Short Positions closed…

Short Term:
Their are no short-term opportunities to the upside.
As good supply did not come into the market, short-term position to the downside should have been closed.
 
Intermediate & Long Term:  
Intermediate and long-term bulls should maintain existing positions.
There are no intermediate or long term opportunities to the downside.
 
Market Trends:
 
Intra-day: Up.
Short Term: Neutral.
Intermediate Term: Neutral
Long Term:  Neutral
The stock market, as measured by the Wyckoff Wave, traded higher on increased volume. It closed in the middle of a narrower price spread, in a neutral condition relative to the Technometer. The price spread and volume suggest the presence of supply.

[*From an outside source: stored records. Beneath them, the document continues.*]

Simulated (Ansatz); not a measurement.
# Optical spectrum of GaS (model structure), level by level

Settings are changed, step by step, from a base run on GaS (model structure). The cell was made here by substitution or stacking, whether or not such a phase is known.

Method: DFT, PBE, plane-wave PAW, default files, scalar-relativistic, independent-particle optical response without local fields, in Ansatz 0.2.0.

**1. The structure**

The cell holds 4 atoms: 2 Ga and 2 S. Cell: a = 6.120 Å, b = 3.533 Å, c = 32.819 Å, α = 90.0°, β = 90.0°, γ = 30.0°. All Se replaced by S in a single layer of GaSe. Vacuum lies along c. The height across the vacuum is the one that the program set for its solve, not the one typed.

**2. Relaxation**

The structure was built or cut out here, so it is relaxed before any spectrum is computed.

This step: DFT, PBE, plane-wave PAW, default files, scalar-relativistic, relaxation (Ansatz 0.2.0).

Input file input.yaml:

A review of the intra-day waves indicates that, while supply was present, it did not come in until the afternoon. The morning’s market action featured a lack of demand.
After a gap opening to the upside, the Wyckoff Wave immediately encountered supply and reacted sharply to point P. Then, it put in a week rally to point Q. The overall lack of progress, coupled with the relatively narrow price spread and volume suggested a lack of demand.
Supply returned at point Q and the Wyckoff Wave reacted. However, the supply was not overpowering. This suggests the Wyckoff Wave could still rally and test the high at point Q.
The Optimism – Pessimism Index rallied slightly. It is in harmony with the Wyckoff Wave when compared with point R. It is also in a negative in harmonious action with the Wyckoff Wave when compared with points D, B, Z and X. This is less significant than a negative divergence.
The Force Index rallied and is now producing low negative readings.
Tomorrow, the Technometer will open in a high neutral condition.
Today, the Wyckoff Wave advanced on poor demand and appears to be in the process of establishing a higher resistance point in the developing trading range. This is scenario #4 that was discussed in yesterday’s report.
Today’s market action does not appear to be an upthrust.  Although price spread narrowed and volume increased, strong supply did not come into the market and the Wyckoff Wave closed in the middle of the trading range. Those are not the characteristics of an upthrust.
While the Wyckoff Wave did not rally strongly through the resistance into new high ground, that scenario cannot be eliminated until the Wyckoff Wave puts in a noticeable reaction.
Scenario #1 is also still in play as the Wyckoff Wave could certainly react, test and/or penetrate the lows at points S and U.
The neutral Technometer is not suggesting an immediate turnaround. In addition the O-P Index is moving back into harmony with the Wyckoff Wave. This indicates some relative strength.
Although the Wyckoff Wave could certainly put in a strong rally, the market action, to this point, has been marked by a lack of demand. It still appears the Wyckoff Wave will react back into the trading range.
Regardless, Wyckoff discipline maintains that if the market did not behave as expected, position should be closed. That was the case. It was expected that the Wyckoff Wave would test the top of the trading range and react. Instead, the Wyckoff Wave rallied slightly past the resistance. While the reaction may happen tomorrow, the possibility the Wyckoff Wave could continue to rally could put short-term bears in a difficult position.